Lavenham prospered from the wool trade in the 15th and 16th centuries, with the town's blue broadcloth being an export of note. By the late 15th century, the town was among the richest in the British Isles, paying more in taxation than considerably larger towns such as York and Lincoln. Several merchant families emerged, the most successful of which was the Spring family.

The town's prosperity at this time can be seen in the lavishly constructed wool church of St Peter and St Paul, which stands on a hill at the top end of the main high street. The church, completed in 1525, is excessively large for the size of the village and with a tower standing 141ft (4 m) high it lays claim to being the highest village church tower in Britain. Other buildings also demonstrate the town's medieval wealth. Lavenham Wool Hall was completed in 1464.

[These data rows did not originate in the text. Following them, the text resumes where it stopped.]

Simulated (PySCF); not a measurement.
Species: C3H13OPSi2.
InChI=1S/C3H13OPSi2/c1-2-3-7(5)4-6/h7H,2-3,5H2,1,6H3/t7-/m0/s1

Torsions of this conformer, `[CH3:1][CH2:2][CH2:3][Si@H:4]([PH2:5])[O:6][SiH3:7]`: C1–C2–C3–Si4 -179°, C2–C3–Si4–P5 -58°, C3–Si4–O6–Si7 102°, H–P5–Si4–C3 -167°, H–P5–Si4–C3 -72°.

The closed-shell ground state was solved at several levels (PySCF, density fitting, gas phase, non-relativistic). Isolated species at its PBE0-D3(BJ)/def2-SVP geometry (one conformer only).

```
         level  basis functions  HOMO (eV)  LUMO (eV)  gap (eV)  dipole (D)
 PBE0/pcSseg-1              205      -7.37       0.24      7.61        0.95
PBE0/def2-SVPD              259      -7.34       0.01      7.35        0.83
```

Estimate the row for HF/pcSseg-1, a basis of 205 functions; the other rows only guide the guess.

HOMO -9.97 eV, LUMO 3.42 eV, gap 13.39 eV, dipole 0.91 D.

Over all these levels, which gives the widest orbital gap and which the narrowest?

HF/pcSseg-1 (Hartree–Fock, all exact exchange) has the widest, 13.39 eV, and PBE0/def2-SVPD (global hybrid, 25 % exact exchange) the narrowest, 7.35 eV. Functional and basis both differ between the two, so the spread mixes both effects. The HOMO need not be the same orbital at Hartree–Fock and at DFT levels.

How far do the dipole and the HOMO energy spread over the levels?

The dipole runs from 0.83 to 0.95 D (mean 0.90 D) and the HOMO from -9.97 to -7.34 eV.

The Guildhall of the catholic guild of Corpus Christi was built in 1529 and stands in the centre of the village overlooking the market square. When visiting the town in 1487, Henry VII fined several Lavenham families for displaying too much wealth. However, during the 16th century Lavenham's industry was badly affected by Dutch refugees settled in Colchester, who produced cloth that was cheaper and lighter than Lavenham's, and also more fashionable. Cheaper imports from Europe also aided the settlement's decline, and by 1600 it had lost its reputation as a major trading town. This sudden and dramatic change to the town's fortune is the principal reason for so many medieval and Tudor buildings remaining unmodified in Lavenham, as subsequent generations of citizens did not have the wealth required to rebuild in the latest styles.

During the reign of Henry VIII, Lavenham was the scene of serious resistance to Wolsey’s ‘Amicable Grant’, a tax being raised in England to pay for war with France. However, this was happening without the consent of parliament. In 1525, 10,000 men from Lavenham and the surrounding villages took part in a serious uprising that threatened to spread to the nearby counties of Essex and Cambridgeshire. However, the revolt was suppressed for the King by the Dukes of Norfolk and Suffolk, with the aid of local families. Elizabeth I visited the town during a Royal Progress of East Anglia in 1578.

Like most of East Anglia, Lavenham was staunchly Parliamentarian throughout the Civil Wars of the 1640s. Most local landowners, such as Sir Nathaniel Barnardiston, Sir Philip Parker and Sir William Spring, were strong advocates of the Parliamentarian cause. There is no record of the town ever being directly involved in the conflict, although the townspeople did provide a troop of soldiers to aid in Parliament's Siege of Colchester in 1648. A grammar school opened in the town in 1647. The settlement was struck by plague in 1666 and 1699. Small pox struck in 1712 and 1713, killing over one in six of Lavenham's residents.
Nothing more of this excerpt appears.